Socket vs SocketChannel
Asked Answered
B

3

88

I am trying to understand SocketChannels, and NIO in general. I know how to work with regular sockets and how to make a simple thread-per-client server (using the regular blocking sockets).

So my questions:

  • What is a SocketChannel?
  • What is the extra I get when working with a SocketChannel instead of a Socket.
  • What is the relationship between a channel and a buffer?
  • What is a selector?
  • The first sentance in the documentation is A selectable channel for stream-oriented connecting sockets.. What does that mean?

I have read the also this documentation, but somehow I am not getting it...

Billybillycock answered 8/1, 2013 at 23:39 Comment(1)
I must apologize for the others who downvoted your question because of the background and not the content. As a fellow graduate student, I totally understand when you are forced to TA a course that is not exactly in your research area, especially when your funding depends on it. I think it's also good that you came here to seek clarification.Fondness
F
72

A Socket is a blocking input/output device. It makes the Thread that is using it to block on reads and potentially also block on writes if the underlying buffer is full. Therefore, you have to create a bunch of different threads if your server has a bunch of open Sockets.

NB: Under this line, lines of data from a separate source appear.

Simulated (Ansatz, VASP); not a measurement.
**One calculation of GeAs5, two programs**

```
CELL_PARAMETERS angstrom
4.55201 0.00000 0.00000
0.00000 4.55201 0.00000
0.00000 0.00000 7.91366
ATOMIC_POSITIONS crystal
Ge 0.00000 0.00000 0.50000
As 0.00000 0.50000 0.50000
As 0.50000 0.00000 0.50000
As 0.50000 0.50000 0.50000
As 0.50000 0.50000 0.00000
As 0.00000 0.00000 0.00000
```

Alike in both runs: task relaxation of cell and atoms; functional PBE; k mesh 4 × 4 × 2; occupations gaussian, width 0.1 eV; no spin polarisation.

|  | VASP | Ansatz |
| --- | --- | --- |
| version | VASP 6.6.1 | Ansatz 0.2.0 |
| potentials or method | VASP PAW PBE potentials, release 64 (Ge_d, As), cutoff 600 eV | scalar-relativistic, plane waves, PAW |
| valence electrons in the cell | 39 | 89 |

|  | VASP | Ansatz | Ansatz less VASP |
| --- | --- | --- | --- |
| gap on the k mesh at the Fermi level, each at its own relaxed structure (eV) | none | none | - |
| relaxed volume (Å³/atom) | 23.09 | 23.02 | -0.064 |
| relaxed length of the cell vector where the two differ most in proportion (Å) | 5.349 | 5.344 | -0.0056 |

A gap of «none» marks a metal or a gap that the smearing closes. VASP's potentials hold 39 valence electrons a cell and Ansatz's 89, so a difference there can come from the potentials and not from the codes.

A SocketChannel is a non-blocking way to read from sockets, so that you can have one thread communicate with a bunch of open connections at once. This works by adding a bunch of SocketChannels to a Selector, then looping on the selector's select() method, which can notify you if sockets have been accepted, received data, or closed. This allows you to communicate with multiple clients in one thread and not have the overhead of multiple threads and synchronization.

Buffers are another feature of NIO that allows you to access the underlying data from reads and writes to avoid the overhead of copying data into new arrays.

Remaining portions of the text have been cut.